In 1999, we had to have the seals and gaskets in the transmission replaced because of leaking. Until now, we've not had any further transmission problems. Three weeks ago as I was coming home with my son, I turned on a street about a block and a half from my home and all of a sudden there were no gears. I had it towed to a nearby dealer who eventually ended up telling us that the warranty company was only going to cover the cost of the Torque Converter, the rest would be on us. Why? Because of something they called a pre existing condition. One of the clips on the core was broken. Two weeks and $1800 dollars later we have the van back and it runs great. The van is not driven hard - it goes to and from work (4.9 miles each way), soccer games, periodic camping trips and maybe a road trip once a year. It has 70,000 miles on it. Part of that includes a move from Ohio to Florida. The usual stuff.
My question I guess is how were we to know something was broken when we had no external indication that anything was wrong. There were no leaks. The information center above the steering column never gave a clue anything was wrong. Does DC offer any assistance? Has anybody else had problems.

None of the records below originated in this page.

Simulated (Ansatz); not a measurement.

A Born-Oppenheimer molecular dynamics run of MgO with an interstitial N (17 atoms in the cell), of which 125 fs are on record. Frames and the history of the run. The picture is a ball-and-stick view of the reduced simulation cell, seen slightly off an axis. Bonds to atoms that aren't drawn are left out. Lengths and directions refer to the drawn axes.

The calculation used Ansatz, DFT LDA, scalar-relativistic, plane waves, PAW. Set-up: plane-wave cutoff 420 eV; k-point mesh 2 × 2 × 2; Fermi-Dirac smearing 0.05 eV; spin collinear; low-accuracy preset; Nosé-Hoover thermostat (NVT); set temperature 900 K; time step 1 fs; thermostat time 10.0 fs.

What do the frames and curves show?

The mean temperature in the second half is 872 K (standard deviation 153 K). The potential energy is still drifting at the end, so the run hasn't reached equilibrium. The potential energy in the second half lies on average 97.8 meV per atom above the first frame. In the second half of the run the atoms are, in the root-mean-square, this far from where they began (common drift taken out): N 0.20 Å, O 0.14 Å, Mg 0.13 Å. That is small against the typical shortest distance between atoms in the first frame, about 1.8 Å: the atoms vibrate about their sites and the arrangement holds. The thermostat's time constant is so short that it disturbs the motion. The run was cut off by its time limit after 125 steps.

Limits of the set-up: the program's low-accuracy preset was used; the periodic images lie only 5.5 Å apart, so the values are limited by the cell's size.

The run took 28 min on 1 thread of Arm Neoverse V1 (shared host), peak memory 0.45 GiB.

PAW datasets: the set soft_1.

Looks like the party that issued the warranty is unethical, crooked, or liars. We have discovered that a warranty is only as good as the party that issues it. Examples:
#1. We bought a used 1977 VW Bus with 20,700 miles from a VW dealership in January 1979. It had a written 30 day or 1000 mile warranty. We drove it on a 220 mile round trip and had to refuel 3 times...only a dismal 11.1 MPG at 50 MPH. Took it back and the dealership would do NOTHING to fix it. That was our 5th VW and I will NEVER own another Volkswagen (JUNK in German) as long as I live.
#2. The 2nd gear in our 4 speed 1980 Chevy Citation would not stay engaged after the factory warranty expired. Took it to the closest Chevy dealership and gave them the facts. The Chevy dealership rebuilt the manual transmission and did NOT charge us anything.
Chevrolet provide excellent warranty service. Some Volkswagen dealers will do anything to avoid honoring their own written warranty. Does anyone wonder why the sale of Volkswagens is in the toilet?
NOTE to DaimlerChrysler: Honor your warranty and provide repair at NO COST the problem automatic transmissions that are caused by poor or cheap design.
http://www.autosite.com/editoria/asmr/svolfc.asp
Oh and if we want to about talk great companies horning warranties, try me trying to have GM honor my two year old Chevy Vega's warranty after it rusted out only after two years and its rear end back fired and caught on fire, almost killing my dog. Stupid me for believing Motor Trend's car of the year was really a good reliable car. After two years and fighting with GM in the courts, I was done with them. See we all have different experiences with cars. I see you have had no problems with GM, where I on the other hand was dragged through the mud by them nearly 30 years ago.
God Bless those aluminum block engines.
I'll check in on all of you from time to time, but I'm sure that I won't miss a thing. Good luck to all, even those who don't own Chrysler superior minivans. ;-)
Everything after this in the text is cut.